Thursday, April 18, 2013

Will Google Hang Up on Voice?


Millions of Android users began salivating late Monday when a Google Voice update surfaced. What could it be? The long-sought MMS feature that power users have craved since Mountain View purchased Grand Central in 2007? An update to the pre-historic user interface? International texting? Maybe it would be a way to integrate Google Voice into the main Android messaging client, a feature currently only offered on Sprint’s devices. None of the above.
Like many updates before, the changelog was a downer, described simply as “Improved the reliability of SMS delivery.”
At least Google is paying some attention to its long-neglected internet phone service. It needs to; Google Voice is being overtaken almost daily by Android and iOS chat applications that offer nearly all the features Google Voice lacks. But whether Google Voice will continue, or remain a standalone app as we know it, is uncertain. Google pulled the plug on its popular Reader RSS reading service last month, so anything is possible.
For its 3.5 million daily users Google Voice is a Big Deal. Many have literally become associated with their 10-digit Google Voice numbers and addicted to the service’s once cutting-edge features.

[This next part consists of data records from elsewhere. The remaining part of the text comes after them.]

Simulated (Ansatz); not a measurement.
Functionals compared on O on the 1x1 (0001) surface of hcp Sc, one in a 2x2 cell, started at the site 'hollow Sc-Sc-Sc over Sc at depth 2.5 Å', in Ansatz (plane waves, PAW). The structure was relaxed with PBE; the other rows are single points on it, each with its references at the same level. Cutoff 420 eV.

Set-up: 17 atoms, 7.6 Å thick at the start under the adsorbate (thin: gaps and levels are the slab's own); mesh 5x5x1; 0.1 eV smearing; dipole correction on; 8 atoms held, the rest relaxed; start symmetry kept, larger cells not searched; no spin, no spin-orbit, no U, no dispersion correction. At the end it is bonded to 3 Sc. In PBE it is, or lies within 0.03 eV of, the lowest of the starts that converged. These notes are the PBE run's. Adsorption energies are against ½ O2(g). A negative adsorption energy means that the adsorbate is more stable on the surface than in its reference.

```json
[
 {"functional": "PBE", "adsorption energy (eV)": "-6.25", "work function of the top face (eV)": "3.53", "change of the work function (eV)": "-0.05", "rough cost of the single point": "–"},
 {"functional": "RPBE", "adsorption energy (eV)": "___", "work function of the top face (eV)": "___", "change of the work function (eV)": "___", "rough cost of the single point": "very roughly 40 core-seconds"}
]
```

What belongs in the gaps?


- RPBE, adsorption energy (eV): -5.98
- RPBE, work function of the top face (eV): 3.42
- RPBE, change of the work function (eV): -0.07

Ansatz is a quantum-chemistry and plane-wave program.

Those cutting-edge features aren’t so novel now. The ability to talk and text from the same phone number on multiple devices seems so yesterday. Even Verizon offers computer and tablet texting, in both the SMS and MMS flavors.
That leaves Google Voice users in a love-hate relationship, always wondering when they should jump ship and call off the love affair — all of which is clearly evident on Google Groups messaging boards: “MMS…. MMMS….MMS….Come on already!” posted one frustrated Google Voice fan.
Or, consider this Tuesday posting:
I wish Google would stop teasing us with Voice and just shut it down (instead of Reader which actually works). Google Voice has been problematic ever since their stupid push to shove Plus and Hangouts down our throats. I can’t get Voice to interact with Google Talk so I can use my PC and headphones to make and receive calls. They just haven’t worked in years, and it requires a LOT of effort to get any kind of functionality. And now that I’ve got a new Windows 8 computer, I can’t get the extension to call me whatsoever. I’m really starting to despise everything Google does. Do us a favor Google, and just END Chat, Talk, and Voice, and then go try to stand on your own with the stupid Plus and Hangouts which are obviously your beloved love child. Reader was awesome, PLUS SUCKS!
What we do know about Google Voice is that, in 2011, Mountain View integrated the entire operations into its real-time communications team. Headed by Vic Gundotra, that’s where the company houses its social-networking site Google+, Hangouts, Chat, and Talk.
These services all contain often-competing and disjointed messaging platforms that are likely to merge soon under a new product with a nickname of Babel. If and how Google Voice gets baked into that cake mix is unclear. Google refuses to even acknowledge Babel despite code of its existence popping up in a myriad Google products.
“As a company, we’re very invested in real-time communications,” spokeswoman Iska Hain said in a recent interview. “Google Voice is obviously a prominent part of our communications team. We don’t have anything to announce now. We’re always looking for ways to innovate and provide the best experience.”
Regarding Google Voice, Hain added: “We’re not going to leave those users high and dry. We have to think about how to make it better.”
It’s been more than five years since Google acquired Grand Central to create Google Voice,  and yet the service hasn’t really gotten much better.
The last time the Google Voice blog was updated was days before Christmas, when the service offered free calling from Santa Claus — a magnetic pole away from what the service’s users were really craving. The most recent substantial announcement on the blog was in March 2012, when voicemail integration was declared for the Ice Cream Sandwich version of Android.
Users aren’t giving up hope. Consider an Android Police teardown of the updated Google Voice application. It reveals what the Android fanboy blog describes as “an eyebrow-raising tidbit.” Android Police’s Ron Amadeodiscovered that the Google Voice app’s new innards allow for the importation of Google Voice settings into other apps, meaning the service is ripe to be incorporated into another service such as Babel.
Many expect “Babel” — or whatever it’s going to be called — to be announced at Google’s I/O conference next month.
When pressed, Google’s Hain kept mum:
“We don’t have anything specific to share right now for future products in this space.”